# How to Utilize Linear Regressions in Predictive Analytics

*Linear regression* is a statistical method that analyzes and finds relationships between two variables. In predictive analytics it can be used to predict a future numerical value of a variable.

Consider an example of data that contains two variables: past data consisting of the arrival times of a train and its corresponding delay time. Suppose you want to predict what the delay would be for the next train. If you apply linear regression to these two variables — the arrival and delay times — you can generate a linear equation such as

Delay = a + (b * Arrival time) + d

This equation expresses the relationship between delay time and arrival time. The constants *a* and *b* are the model’s parameters. The variable *d* is the *error term* (also known as the *remainder*) — a numerical value that represents the mismatch between the two variables *delay* and *arrival time*. If the error is not equal to zero, then that might indicate that there are criteria affecting the variable *delay*.
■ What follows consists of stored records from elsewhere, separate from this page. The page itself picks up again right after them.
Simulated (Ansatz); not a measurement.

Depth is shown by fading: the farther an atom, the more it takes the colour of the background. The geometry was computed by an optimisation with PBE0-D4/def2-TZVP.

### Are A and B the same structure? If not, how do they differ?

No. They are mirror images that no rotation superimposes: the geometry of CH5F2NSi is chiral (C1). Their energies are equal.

If you’re sitting at the train station, you can simply plug the arrival time into the preceding equation and you can compute the expected delay, using the linear regression model’s given parameters *a, b,* and *d*.

Linear regression is (as you might imagine) most suitable for linear data. But it’s very sensitive toward outliers in the data points. The outliers in your data can have a significant impact on the model. It is recommended that you remove those outliers from the training set if you’re planning to use linear regression for your predictive model.